Chapter 10 Regression

10.1 Chapter Notes

Regression gives us a measure of how much one variable changes when we change another. In the plot below we have a collection of heights and weights of 471 men aged 18-24. A dashed line is plotted for the SD line. By looking at the points inside the vertical strip at 73 inches tall, we can see that most men who are one SD about average height are less than one SD above average weight - they lie below the SD line:

The solid line is the regression line - it estimates the average weight corresponding to each height. For every increase of \(SD_x\) in height, the regression line here predicts an average increase of \(r\times SD_y\) in weight, where \(r\) is the correlation coefficient. Here is a plot of the averages at each height, along with the regression line:

The regression line is a smoothed version of this graph of averages. It can perform better or worse at this. If there is a non-linear relationship between the variables, the regression line will not reflect it.

There are some examples in the chapter of predicting a y variable for a subject, given a value for their x variable and information about the regression line.

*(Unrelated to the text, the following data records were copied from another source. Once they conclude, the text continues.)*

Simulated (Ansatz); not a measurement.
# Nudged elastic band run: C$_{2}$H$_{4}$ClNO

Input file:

I’ve been exposed to linear regression from a few different sources now (actuarial exams, Statistical Rethinking etc.) but for some reason I really got stuck this time on the relationship between the correlation coefficient and the regression line. In particular, it was not at all intuitive for me that the slope of the regression line should be \(r \times SD_y / SD_x\) when regressing \(y\) onto \(x\), but also \(r \times SD_x / SD_y\) when regressing \(x\) on to \(y\). It really seemed that when you flip the axes, the slope should be \(1/r \times SD_x / SD_y\). In the height and weight example, it’s easy to believe that when you increase height by one \(SD_{ht}\) you would predict an average weight increase of \(r \times SD_{wt}\). However it is also true that when you increase weight by one \(SD_{wt}\), you predict an average height increase of \(r \times SD_{ht}\). You predict an increase of less than one \(SD\) in your dependant variable for an increase of one \(SD\) in your independent variable, no matter which one you assign to which. And this is not a quirk of the height and weight data in the chapter, but is true of any pair of variables where we would want to calculate Pearson’s correlation coefficient. Confusing!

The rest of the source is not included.